Four questions were posed in the consultation document:

  1. Should all regulations relating to names be repealed?
  2. Should regulations relating to names be retained but reduced and simplified?
  3. Should the list of ‘sensitive’ words be reduced, and if so, which words should be removed?
  4. Should the list of words on the ‘same as’ list be reduced? If so, which words should be removed?

Although there was not overwhelming support to simplify the ‘sensitive’ word regulation, the majority of respondents did acknowledge that some regulation was required in order to protect consumers.

I am pleased to note that, following the consultation, the list of ‘sensitive’ words is to be reduced. The response document suggests that words including Authority, Board, Data protection, Group, Holding, Registry and United Kingdom are to be removed from the list.  A significant number of sensitive words will, however, remain subject to appropriate review, including those suggesting a connection with a government or local authority.

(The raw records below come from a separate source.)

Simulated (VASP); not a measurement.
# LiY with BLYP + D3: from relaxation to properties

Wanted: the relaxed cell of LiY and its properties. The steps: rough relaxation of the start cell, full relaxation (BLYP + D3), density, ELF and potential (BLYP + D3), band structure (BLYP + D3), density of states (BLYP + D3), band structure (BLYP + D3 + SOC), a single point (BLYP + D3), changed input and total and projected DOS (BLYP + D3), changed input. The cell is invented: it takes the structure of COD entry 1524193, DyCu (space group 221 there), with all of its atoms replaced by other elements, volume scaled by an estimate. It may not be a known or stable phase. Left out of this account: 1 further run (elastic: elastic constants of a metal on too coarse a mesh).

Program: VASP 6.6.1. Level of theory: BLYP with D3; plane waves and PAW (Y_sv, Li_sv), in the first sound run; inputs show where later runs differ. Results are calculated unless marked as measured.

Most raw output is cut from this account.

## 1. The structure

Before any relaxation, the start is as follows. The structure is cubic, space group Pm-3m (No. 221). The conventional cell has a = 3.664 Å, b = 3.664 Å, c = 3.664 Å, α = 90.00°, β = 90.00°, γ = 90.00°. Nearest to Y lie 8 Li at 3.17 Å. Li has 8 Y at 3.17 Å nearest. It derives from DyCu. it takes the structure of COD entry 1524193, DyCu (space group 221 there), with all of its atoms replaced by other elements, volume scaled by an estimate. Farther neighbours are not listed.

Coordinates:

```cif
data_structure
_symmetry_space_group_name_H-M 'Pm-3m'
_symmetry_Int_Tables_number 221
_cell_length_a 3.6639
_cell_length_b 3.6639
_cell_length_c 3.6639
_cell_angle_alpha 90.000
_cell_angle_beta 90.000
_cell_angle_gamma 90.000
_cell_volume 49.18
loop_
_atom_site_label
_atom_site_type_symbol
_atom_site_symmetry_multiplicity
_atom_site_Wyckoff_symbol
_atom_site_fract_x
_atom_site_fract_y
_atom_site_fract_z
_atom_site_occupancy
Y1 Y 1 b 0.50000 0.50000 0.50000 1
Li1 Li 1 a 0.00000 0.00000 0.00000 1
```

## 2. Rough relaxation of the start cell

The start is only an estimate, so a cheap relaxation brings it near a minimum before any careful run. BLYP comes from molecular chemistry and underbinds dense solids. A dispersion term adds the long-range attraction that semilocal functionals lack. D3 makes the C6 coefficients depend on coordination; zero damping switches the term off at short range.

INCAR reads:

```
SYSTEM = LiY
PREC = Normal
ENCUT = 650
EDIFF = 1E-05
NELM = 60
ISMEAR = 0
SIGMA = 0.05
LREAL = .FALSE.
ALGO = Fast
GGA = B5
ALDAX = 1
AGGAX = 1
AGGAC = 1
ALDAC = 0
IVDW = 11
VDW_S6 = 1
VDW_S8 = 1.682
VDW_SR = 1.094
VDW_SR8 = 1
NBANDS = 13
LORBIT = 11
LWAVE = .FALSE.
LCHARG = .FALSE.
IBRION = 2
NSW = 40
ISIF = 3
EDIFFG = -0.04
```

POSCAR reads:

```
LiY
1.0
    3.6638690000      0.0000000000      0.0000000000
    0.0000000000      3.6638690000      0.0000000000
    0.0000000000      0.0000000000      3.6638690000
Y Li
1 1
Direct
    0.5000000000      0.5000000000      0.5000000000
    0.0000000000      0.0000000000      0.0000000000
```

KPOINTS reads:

The removal of words such as ‘Group’ or ‘Holdings’ from the sensitive words list is particularly welcome as it will simplify incorporations and/or name changes which are required as a matter of internal reorganisation or restructuring. The proposed removal of these (and many other) words from the ‘same as’ list will have a similar effect on proposed name swaps within the same group of companies.

In addition to these simplifications, the government has noted its intention to merge legislation concerning company and business names with laws concerning trading disclosures. These stipulate what information businesses are obliged to display on their stationery, correspondence and signs at business premises.

Clearer laws will assist companies in two respects. First, compliance should be more straightforward, as the government’s proposal is to set out the requirements in a more user-friendly, tabular format. Second, the anticipated laws should aid incorporations and reorganisations by cutting bureaucracy and costs.

We will provide an update when the draft regulations are available. It is anticipated that the legislation will take effect in 2014.